European chemical industry losing competitiveness, action needed now

(Picture Cefic)

Cefic launched its competitiveness study confirming and emphasising the severity of the situation for the EU chemicals industry; over 11 million tons of capacity have already been announced to be closed for 2023-2024, affecting 21 major sites. By delving into the current state of the European chemical industry and its competitiveness on the global stage, this report reinforces the Antwerp Declaration through a wealth of data and comparative illustrations. The European chemical industry is at a breaking point.

“For the sake of our industry and the 1.2 million of workers it directly employs, we need bold and urgent action today. Lowering energy costs, ensuring access to critical raw materials, and fostering innovation are absolutely critical. If our industry falls, entire value chains fall with it: healthcare, automotive, renewable energy, and the breakthrough Green Deal technologies that are essential for the transition. We say it again, louder and clearer: for the future of Europe, we need our new EU decision makers to act now”, Marco Mensink, Cefic’s Director General, declared.

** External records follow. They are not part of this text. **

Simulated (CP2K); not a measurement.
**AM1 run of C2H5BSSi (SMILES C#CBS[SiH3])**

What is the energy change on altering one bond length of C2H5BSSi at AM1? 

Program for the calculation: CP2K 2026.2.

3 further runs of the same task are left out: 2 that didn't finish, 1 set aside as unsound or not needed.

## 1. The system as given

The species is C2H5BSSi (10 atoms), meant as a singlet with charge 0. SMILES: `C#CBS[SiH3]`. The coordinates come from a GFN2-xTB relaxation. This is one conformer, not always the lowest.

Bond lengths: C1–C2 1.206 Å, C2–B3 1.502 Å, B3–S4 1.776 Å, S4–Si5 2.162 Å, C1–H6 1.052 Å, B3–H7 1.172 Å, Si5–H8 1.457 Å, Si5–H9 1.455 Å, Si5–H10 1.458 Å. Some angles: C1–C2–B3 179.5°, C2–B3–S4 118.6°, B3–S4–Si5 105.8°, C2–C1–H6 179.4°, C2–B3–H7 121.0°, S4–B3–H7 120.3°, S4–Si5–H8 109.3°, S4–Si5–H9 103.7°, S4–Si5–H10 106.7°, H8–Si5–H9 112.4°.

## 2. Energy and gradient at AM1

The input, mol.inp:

The competitiveness study, commissioned to Advancy, explores how the EU chemical industry compares competitively with the USA, China, Japan, Brazil, India and the Middle East, and which are the main cost and non-cost drivers for competitiveness in Europe. It concludes that the competitive position of our industry – a fundamental building block of everyday life – has weakened on both cost and non-cost factors varying from high energy, environmental and regulatory costs to administrative hurdles around innovation and human capital. The latter often resulting in delayed investments or decisions to invest outside of Europe.